Wealth managers and major stock market players in the Gulf are gearing up for significant volatility in stock and currency markets ahead of the following US election. They are developing strategies to maximise potential gains for their clients, particularly family offices, while mitigating substantial downside risks.
To navigate potential market disruptions, they are focusing on alternative assets such as private equity and real estate. They are implementing advanced options strategies to protect against anticipated declines, restructuring portfolios to include ‘value’ stocks, and maintaining liquidity to respond quickly to market changes.
“The upcoming US presidential election isn’t just another political event; it’s a pivotal moment for global markets,” said Anuj Goel, Senior Executive Officer at Dubai-based Century Private Wealth. “Investors are positioning themselves based on intriguing signals in the options market.”
Executives from wealth management firms in Dubai and India emphasised the need for proactive and strategic approaches. They are not just aiming to weather potential storms but are positioning to capitalise on market shifts.

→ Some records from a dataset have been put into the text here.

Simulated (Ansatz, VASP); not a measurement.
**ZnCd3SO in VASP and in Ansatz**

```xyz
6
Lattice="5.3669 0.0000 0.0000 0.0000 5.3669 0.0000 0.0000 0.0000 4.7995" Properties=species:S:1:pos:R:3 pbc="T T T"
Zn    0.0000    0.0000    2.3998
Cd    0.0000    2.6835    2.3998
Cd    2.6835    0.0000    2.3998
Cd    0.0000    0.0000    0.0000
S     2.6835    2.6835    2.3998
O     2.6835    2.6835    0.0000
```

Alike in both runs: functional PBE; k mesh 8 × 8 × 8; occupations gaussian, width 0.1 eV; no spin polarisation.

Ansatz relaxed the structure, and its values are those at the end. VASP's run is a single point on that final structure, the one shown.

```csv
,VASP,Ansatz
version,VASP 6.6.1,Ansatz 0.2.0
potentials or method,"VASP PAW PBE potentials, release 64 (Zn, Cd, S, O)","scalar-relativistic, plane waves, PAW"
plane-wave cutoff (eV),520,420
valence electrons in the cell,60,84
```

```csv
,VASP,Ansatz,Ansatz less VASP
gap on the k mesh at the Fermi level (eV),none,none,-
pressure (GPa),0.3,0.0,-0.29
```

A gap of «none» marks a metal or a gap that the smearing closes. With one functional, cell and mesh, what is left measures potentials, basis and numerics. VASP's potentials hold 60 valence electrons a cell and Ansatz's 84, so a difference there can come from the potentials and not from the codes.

Currency markets are also a focus, with experts noting that the US dollar’s strong performance could shift dramatically based on the election outcome. For GCC investors, whose currencies are pegged to the dollar, these changes are crucial. Ajay Kedia, a currency market expert, added that geopolitical factors, such as US-China relations, could further complicate currency markets post-election.
Goel stated that while US elections have global implications, there are valuable opportunities in GCC markets. His firm is actively adjusting portfolios and stress-testing investments to manage risks effectively, particularly for GCC clients and family offices.